Read Michael Feather's book "Working effectively with Legacy Code"
This is a GREAT book.
If you don't like that answer, then the best advice I can give would be:
First, stop making new legacy code[1]
[1]: Legacy code = code without unit tests and therefore an unknown
Changing legacy code without an automated test suite in place is dangerous and irresponsible. Without good unit test coverage, you can't possibly know what affect those changes will have. Feathers recommends a "stranglehold" approach where you isolate areas of code you need to change, write some basic tests to verify basic assumptions, make small changes backed by unit tests, and work out from there.
NOTE: I'm not saying you need to stop everything and spend weeks writing tests for everything. Quite the contrary, just test around the areas you need to test and work out from there.
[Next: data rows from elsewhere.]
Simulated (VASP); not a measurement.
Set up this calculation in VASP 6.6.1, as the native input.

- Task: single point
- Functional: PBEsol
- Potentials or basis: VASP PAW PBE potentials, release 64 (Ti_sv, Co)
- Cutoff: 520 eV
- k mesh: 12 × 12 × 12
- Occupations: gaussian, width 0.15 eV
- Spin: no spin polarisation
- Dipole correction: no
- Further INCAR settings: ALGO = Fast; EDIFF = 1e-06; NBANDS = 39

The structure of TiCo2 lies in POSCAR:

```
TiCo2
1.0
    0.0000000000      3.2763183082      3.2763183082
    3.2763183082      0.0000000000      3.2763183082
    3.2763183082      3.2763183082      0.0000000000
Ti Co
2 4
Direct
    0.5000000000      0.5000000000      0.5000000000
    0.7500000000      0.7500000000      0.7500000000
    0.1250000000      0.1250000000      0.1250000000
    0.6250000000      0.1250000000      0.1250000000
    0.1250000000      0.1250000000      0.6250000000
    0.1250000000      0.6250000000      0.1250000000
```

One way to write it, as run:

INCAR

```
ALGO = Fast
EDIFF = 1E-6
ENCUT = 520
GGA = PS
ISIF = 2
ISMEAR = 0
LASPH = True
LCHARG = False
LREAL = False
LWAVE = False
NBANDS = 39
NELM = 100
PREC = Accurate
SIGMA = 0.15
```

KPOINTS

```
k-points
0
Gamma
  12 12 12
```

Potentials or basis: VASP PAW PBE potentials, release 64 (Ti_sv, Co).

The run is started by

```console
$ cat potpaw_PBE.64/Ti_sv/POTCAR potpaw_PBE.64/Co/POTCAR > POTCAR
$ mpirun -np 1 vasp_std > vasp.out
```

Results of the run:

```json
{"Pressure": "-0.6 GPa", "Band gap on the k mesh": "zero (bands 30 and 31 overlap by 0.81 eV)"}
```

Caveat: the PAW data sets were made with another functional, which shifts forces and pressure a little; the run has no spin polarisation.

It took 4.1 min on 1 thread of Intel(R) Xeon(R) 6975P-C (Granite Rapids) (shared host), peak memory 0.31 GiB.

Jimmy Bogard and Ray Houston did an interesting screen cast on a subject very similar to this:
http://www.lostechies.com/blogs/jimmy_bogard/archive/2008/05/06/pablotv-eliminating-static-dependencies-screencast.aspx
I work with a legacy 1M LOC application written and modified by about 50 programmers.
* Remove unused code
Almost useless... just ignore it. You wont get a big Return On Investment (ROI) from that one.
* Remove duplicated code
Actually, when I fix something I always search for duplicate. If I found some I put a generic function or comment all code occurrence for duplication (sometime, the effort for putting a generic function doesn't worth it). The main idea, is that I hate doing the same action more than once. Another reason is because there's always someone (could be me) that forget to check for other occurrence...
* Add unit tests to improve test coverage where coverage is low
Automated unit tests is wonderful... but if you have a big backlog, the task itself is hard to promote unless you have stability issue. Go with the part you are working on and hope that in a few year you have decent coverage.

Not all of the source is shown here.